The first time I heard Prelude No. 1 in C Major I was hooked. Of course I didn't know at the time what it was called but I heard a piano player perform this beautiful composition when I was about 8 years old and knew I had to play it. My gracious piano teacher suggested that although I wasn't quite ready to tackle that piece by Johann Sebastian Bach quite yet, there were many others by the composer in simple arrangements I could start with. After that whenever I got a new piano book I would quickly scan the table of contents to find the songs written by Bach and dive into those first. Bach, by any sort of musical measuring stick I apply, is my favourite composer.
         Bach came from a dynasty of musicians and he raised a family of musicians. He was a church composer and performer for much of his life and and also worked in the royal court for a time, but returned to the church (at a much lower salary) where he could express his devotion to God through his music. His abilities as an organist were highly respected during his lifetime, but he was not widely regarded as a great composer until his music was rediscovered by other composers the likes of Mozart and Mendelssohn. Bach's influence can be felt today and it has been suggested that those who don't know classical music, know Bach.
         Bach composed for many different instruments and his works are considered genius by many scholars. Bach however believed his talent was only part of the equation. He studied the works of other composers, often walking for many miles to hear the performances of others, gleaning what he could, and working by candlelight late into the night to make copies of adaptations of his contemporaries. "I have worked hard, " he once said, "anyone who works just as hard will go just as far."
         I love listening to his Brandenburg Concertos, Air from Orchestral Suite No. 3 and numerous others because his focus on beautiful melodies is unparalleled. However his contribution can't be found only in his repertoire but also in the techniques he applied to that music.
         Prior to Bach, keyboard playing rarely involved the use of the performer's thumbs. Bach's new fingering techniques retained many features of conventional playing of the time, but introduced far greater use of the thumb.
         Anyone who has taken a piano lesson has had a teacher talk of the importance of hand position and correct fingering. It can mean the difference between a competent or completely sloppy version of a piece. So you straighten your posture, double check your finger position, and practice, practice, practice to get the song sounding right. But imagine sitting at the instrument and totally re-envisioning how to create tone by repositioning your hands and incorporating the use of thumbs. So necessary to keyboard players today…so revolutionary in its day.
         New and great ideas don't happen on their own. Individuals like you and I tap into imagination, creativity…perhaps even a spark of genius…and then need to display the courage to make the attempt, and the resolve to keep going regardless of initial success or not.

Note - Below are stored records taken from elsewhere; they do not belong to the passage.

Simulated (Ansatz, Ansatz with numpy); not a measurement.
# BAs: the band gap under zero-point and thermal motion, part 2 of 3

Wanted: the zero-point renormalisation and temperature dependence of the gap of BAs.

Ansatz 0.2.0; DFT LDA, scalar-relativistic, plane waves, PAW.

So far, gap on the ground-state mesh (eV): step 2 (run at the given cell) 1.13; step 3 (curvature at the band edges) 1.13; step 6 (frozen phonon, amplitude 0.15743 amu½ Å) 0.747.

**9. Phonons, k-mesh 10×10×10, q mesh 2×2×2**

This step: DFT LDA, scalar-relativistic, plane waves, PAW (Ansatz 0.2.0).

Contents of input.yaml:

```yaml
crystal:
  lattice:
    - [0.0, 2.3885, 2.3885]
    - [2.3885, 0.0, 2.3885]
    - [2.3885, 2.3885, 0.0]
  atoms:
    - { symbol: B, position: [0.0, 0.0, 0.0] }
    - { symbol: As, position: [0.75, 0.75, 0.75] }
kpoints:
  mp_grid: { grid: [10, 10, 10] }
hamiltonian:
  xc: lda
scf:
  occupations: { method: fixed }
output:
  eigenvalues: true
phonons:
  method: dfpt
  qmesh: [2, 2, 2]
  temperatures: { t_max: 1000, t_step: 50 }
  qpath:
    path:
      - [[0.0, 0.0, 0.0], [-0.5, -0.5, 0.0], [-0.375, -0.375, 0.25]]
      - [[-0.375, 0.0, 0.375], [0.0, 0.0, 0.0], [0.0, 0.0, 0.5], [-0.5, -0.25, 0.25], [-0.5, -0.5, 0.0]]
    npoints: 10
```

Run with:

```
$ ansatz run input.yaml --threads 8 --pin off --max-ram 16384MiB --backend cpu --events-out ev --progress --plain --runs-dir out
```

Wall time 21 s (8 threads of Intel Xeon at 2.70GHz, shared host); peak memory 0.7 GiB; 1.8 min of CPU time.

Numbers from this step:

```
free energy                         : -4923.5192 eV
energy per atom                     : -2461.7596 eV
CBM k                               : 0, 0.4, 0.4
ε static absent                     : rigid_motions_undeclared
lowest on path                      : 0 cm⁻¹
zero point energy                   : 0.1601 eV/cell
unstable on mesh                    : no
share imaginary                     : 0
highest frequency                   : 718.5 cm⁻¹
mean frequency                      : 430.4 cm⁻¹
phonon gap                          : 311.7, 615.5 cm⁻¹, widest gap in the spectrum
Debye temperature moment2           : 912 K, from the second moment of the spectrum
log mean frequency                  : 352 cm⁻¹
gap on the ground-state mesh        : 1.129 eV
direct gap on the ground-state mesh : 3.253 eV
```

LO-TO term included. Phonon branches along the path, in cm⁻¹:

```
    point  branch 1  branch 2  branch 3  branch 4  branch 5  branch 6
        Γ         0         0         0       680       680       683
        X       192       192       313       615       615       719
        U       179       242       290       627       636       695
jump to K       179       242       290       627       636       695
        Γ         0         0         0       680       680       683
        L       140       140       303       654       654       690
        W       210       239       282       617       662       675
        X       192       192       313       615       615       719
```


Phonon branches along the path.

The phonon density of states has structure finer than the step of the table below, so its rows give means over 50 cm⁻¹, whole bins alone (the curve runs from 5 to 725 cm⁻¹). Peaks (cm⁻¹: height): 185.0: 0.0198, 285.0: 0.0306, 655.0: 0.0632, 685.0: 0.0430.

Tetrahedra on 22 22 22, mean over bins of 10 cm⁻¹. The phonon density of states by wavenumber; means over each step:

         As we take a look around the homes we live in, the spaces we work in, or the ways we get from place to place we have to recognize that we are the beneficiaries of the minds of inventors, designers and innovators who had ideas and then took the steps to act on them. But for each item or idea we can see or utilize there is a trail of discarded paper, prototypes and projects that didn't quite make it but continue to be built upon. Some of those ideas may end up on our computers, in our stores, or as options in our homes. Other times those innovations are the ones meant just for use in our own lives; finding the best way to explain the homework to our child, reorganizing our activities to reflect our priorities; or recognizing the strengths we have to complete what is needed in a way unique to us. We may not all invent something the world will embrace, but we can each bring innovation to our lives and communities that can have as profound an impact as incorporating 10 fingers in the playing of fugues in concert halls, or scales in our living room.
          We need to be willing to see beyond the way things are now and imagines ourselves to be the one that can make something happen in a way it never has before. Sometimes the greatest innovations are right in front of our eyes--or at the end of our hands. That's my outlook.